Number of rounds

[tuanl]

You play a game with a opponent. The game consists of the number of rounds, dcided before the game starts. In each round, your probability of winning is 0.45 and the opponent's probability of winning is 0.55. A player gets 1 point after winning each round. Who has more points afer finishing all the rounds is the winner of the entire game. If both players end with the same number of points, result is considered to draw. If you have a position of determining the number of rounds. Then how many rounds should you chose to maximize your chance of being winner?

PS: I tried using Wolfram Alpha to find the value of N to obtain the maximum value of \(sum_{n=floor{N/2}+1}^{N} (0.45)^n*(0.55)^{N-n}* \binom {N}{n}\), but Wolfram failed. By brute-forcing using Excel for N up to 16, I think N=1 gives the maximum chance, which surprises me.

 

[DieterD]

Seems pretty intuitive to me. Since you're the underdog, you want to play as few rounds as possible. Similar to say playing roulette, the more often you play, the more likely you are to lose.

 

[pruse]

For \(n\) odd, you either win the last round, and you've come out at least even in the previous \(n-1\) rounds, or you lose the last round but you've come out on top in the previous \(n-1\):
\( P_n = 0.55P_{n-1}+0.45 \large( P_{n-1}+\binom{n-1}{\frac{n-1}{2}}0.45^{\frac{n-1}{2}}0.55^{\frac{n-1}{2}}\large)=P_{n-1}+\binom{n-1}{\frac{n-1}{2}}0.45^{\frac{n+1}{2}}0.55^{\frac{n-1}{2}} \)

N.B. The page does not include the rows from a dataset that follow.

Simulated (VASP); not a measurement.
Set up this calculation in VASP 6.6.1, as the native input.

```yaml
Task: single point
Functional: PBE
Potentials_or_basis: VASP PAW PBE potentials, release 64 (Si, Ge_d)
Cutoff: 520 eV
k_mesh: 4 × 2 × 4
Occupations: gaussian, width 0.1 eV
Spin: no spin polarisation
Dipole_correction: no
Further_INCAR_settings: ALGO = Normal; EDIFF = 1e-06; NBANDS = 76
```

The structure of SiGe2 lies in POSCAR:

For \(n\) even, you either win the last round and you've also won the \(n-1\) rounds before, or you lose the last round and in the previous \(n-1\) rounds you're up by at least 2 rounds:

\( P_n = 0.45P_{n-1}+0.55\large( P_{n-1}-\binom{n-1}{\frac{n}{2}}0.45^{\frac{n}{2}}0.55^{\frac{n-2}{2}}\large)=P_{n-1}-\binom{n-1}{\frac{n}{2}}0.45^{\frac{n}{2}}0.55^{\frac{n}{2}} \)

So you only have to check if your decrease from odd to even is less than your increase from even to odd. This shouldn't be hard.

 

[tuanl]

So you only have to check if your decrease from odd to even is less than your increase from even to odd. This shouldn't be hard.

Nice recursion! Yes, it's not hard on this part Did you get 1 as the result too?

 

[pruse]

Ha, are you serious? You were looking for a rigorous solution, and I set you up for one; the rest of it should be right-quick...

We have to check the ratio of \(\binom{2k}{k}0.45^{k+1}0.55^{k}\) to \(\binom{2k-1}{k}0.45^k0.55^k\), which is easily computed as \(2\cdot 0.45 = 0.9<1\). This shows that your probability decreases from an odd number of rounds, \(2k-1\) to an even number of rounds \(2k\), more than it increases from \(2k\) to \(2k+1\), confirming your conclusion that 1 is the number of rounds that optimizes your probability.

The lesson? If you want to verify an inequality, checking increments between successive terms can sometimes be more tractable than dealing with formulas that don't have closed forms.